We think it clear from this record that petitioner was functioning as a business corporation and not as a mere collection agency operating as a cooperative corporation. Our conclusion is based on the particular facts here presented. It will serve no useful purpose to review other authorities. We sustain the respondent’s action in adding to petitioner’s income, for the taxable year involved, the sum of $182,249.58.

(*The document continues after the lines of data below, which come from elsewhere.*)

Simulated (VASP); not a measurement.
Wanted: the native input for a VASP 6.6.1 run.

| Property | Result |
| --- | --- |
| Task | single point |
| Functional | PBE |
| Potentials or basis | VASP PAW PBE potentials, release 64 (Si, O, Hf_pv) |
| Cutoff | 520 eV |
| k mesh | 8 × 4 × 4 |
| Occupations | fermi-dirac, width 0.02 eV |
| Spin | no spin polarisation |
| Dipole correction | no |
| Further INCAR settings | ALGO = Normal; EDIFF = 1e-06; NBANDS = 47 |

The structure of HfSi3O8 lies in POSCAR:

There remains for consideration the propriety of respondent’s action in assessing a penalty of $8,567.56 for failure to file an excess profits tax return for the taxable year 1940. It is conceded that no such return was filed. Under section 291 of the Internal Revenue Code, the penalty is to be imposed “unless it is shown that such failure is due to reasonable cause and not due to willful neglect.” For 30 years petitioner has been filing its Federal income tax returns showing no income and showing these service fees credited to members as a liability for accounts payable. On at least two previous occasions the revenue agents have inquired of the petitioner about such treatment of these service fees. Upon being informed of the facts, those agents referred the question of the proper treatment of these fees to higher authority. Later, the revenue agents advised petitioner that its treatment was approved. Relying on this approval, petitioner filed no excess profits tax return for 1940, because such treatment resulted in no taxable income. We think such facts are even more favorable to the taxpayer than those revealed in Hugh Smith, Inc., 8 T. C. 660, in which we struck the penalty. Under such circumstances, we hold that the failure to file such return was based upon a reasonable belief that it was not required and that the imposition of the penalty is not justified.

Decision will he entered under Rule 50.